Reaping the Informational Surplus in Bayesian Persuasion
Ronen Gradwohl, Niklas Hahn, Martin Hoefer, Rann Smorodinsky

TL;DR
This paper analyzes a multi-sender Bayesian persuasion model where the receiver can choose among senders, showing that even slight uncertainty among senders allows the receiver to extract all informational surplus in equilibrium.
Contribution
It introduces a multi-sender Bayesian persuasion framework with sender choice, revealing that uncertainty among senders enables full surplus extraction by the receiver.
Findings
Receiver obtains all informational surplus when senders have uncertain preferences.
Equilibria ensure maximal surplus extraction under slight preference uncertainty.

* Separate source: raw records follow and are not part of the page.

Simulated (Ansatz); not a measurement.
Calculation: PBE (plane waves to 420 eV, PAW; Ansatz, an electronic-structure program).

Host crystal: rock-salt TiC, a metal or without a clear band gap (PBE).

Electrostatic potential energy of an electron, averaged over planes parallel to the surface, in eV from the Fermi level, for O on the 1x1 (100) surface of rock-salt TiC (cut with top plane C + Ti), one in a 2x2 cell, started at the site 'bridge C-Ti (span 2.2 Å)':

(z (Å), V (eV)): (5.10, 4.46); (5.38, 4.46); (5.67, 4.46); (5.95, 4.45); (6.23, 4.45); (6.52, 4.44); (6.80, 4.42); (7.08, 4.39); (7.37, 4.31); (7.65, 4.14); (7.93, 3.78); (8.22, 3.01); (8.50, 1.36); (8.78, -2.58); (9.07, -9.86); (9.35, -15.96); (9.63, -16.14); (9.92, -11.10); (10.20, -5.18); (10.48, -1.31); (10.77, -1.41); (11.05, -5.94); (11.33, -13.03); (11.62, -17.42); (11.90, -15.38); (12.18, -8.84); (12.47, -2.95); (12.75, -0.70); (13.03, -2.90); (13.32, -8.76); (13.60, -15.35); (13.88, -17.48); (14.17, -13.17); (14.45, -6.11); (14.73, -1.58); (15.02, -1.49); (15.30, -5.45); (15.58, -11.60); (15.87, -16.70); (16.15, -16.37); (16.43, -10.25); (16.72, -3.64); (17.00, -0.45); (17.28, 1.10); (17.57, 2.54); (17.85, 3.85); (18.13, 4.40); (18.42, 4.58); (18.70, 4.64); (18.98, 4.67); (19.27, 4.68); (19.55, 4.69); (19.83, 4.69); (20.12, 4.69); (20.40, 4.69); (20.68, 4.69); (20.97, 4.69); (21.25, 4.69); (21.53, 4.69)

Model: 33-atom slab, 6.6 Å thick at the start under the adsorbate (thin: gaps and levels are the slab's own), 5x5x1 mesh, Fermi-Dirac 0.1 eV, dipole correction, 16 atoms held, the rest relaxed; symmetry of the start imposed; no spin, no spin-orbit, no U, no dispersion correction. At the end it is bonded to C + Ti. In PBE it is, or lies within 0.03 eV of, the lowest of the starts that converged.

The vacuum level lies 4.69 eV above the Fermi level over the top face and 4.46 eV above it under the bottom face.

The model extends Bayesian persuasion to multi-sender scenarios with sender choice.
Abstract
The Bayesian persuasion model studies communication between an informed sender and a receiver with a payoff-relevant action, emphasizing the ability of a sender to extract maximal surplus from his informational advantage. In this paper we study a setting with multiple senders, but in which the receiver interacts with only one sender of his choice: senders commit to signals and the receiver then chooses, at the interim stage, with which sender to interact. Our main result is that whenever senders are even slightly uncertain about each other's preferences, the receiver receives all the informational surplus in all equilibria of this game.